Let's remind ourselves –why are we learning Python?

Why are we learning Python? Because we can use Python to do powerful data science. So let's take a pause from the minutiae of Python Syntax to talk about Data Science and Machine Learning from a high level to orient ourselves with what we've already learned and with where we're headed.

Machine Learning is all about using data to make useful predictions. By the way, you're not going to hear me say "AI" or "Artificial Intelligence" very often. Because to me, AI (in the kindest interpretation of the term) is just really good machine learning. Maybe even so good that it can do some things that humans can do. Hopefully, even better than humans can do them.

But, they're pretty much the same thing, just that to me, the term "AI" brings along with it a lot of extra connotations that I'm not as concerned about at this very moment. I'm talking everything from the hot tech AI startup-hype connotations to the, Terminator murder robot, connotations. It feels to me like the world lets us leave a lot of that extra stuff alone and just talk about the core technology when use the term "Machine Learning." So, if you're here because you want to learn about "AI". Well, you are learning about it, I'm just not going to call it that.
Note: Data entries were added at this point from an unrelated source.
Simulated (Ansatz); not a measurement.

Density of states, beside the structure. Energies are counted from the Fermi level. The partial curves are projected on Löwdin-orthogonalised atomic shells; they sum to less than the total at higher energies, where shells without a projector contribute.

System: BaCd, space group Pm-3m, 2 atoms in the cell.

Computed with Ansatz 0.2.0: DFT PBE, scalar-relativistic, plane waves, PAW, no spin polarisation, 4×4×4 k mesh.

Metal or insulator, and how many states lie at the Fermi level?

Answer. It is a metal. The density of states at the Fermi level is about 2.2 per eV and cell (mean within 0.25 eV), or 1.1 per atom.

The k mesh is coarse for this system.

What have we learned so far?

With that out of the way, what have learned so far? We've learned that Python is our go-to language for doing data science, that Data Scientists use notebooks heavily for doing their work. And we've learned about storing numbers to properly named variables. We've definitely learned more than that, but those are the major highlights.

So, why are we pausing here? Well, we just finished learning about numeric data types in Python (integers and floats) –and by the way, I love that I can use even that basic jargon with you now that we've established it.

The reason I've decided to pause now is because Machine Learning is all about numbers. You might be saying, "Well duh Ryan" But, Machine Learning might be even more about numbers than you currently realize, in order for me to explain what I mean, let's look at a specific example of machine learning that I think everyone will be able to relate to. And while we do that we'll establish a high-level framework for how machine learning modeling works, and we'll learn some important data science terminology along the way.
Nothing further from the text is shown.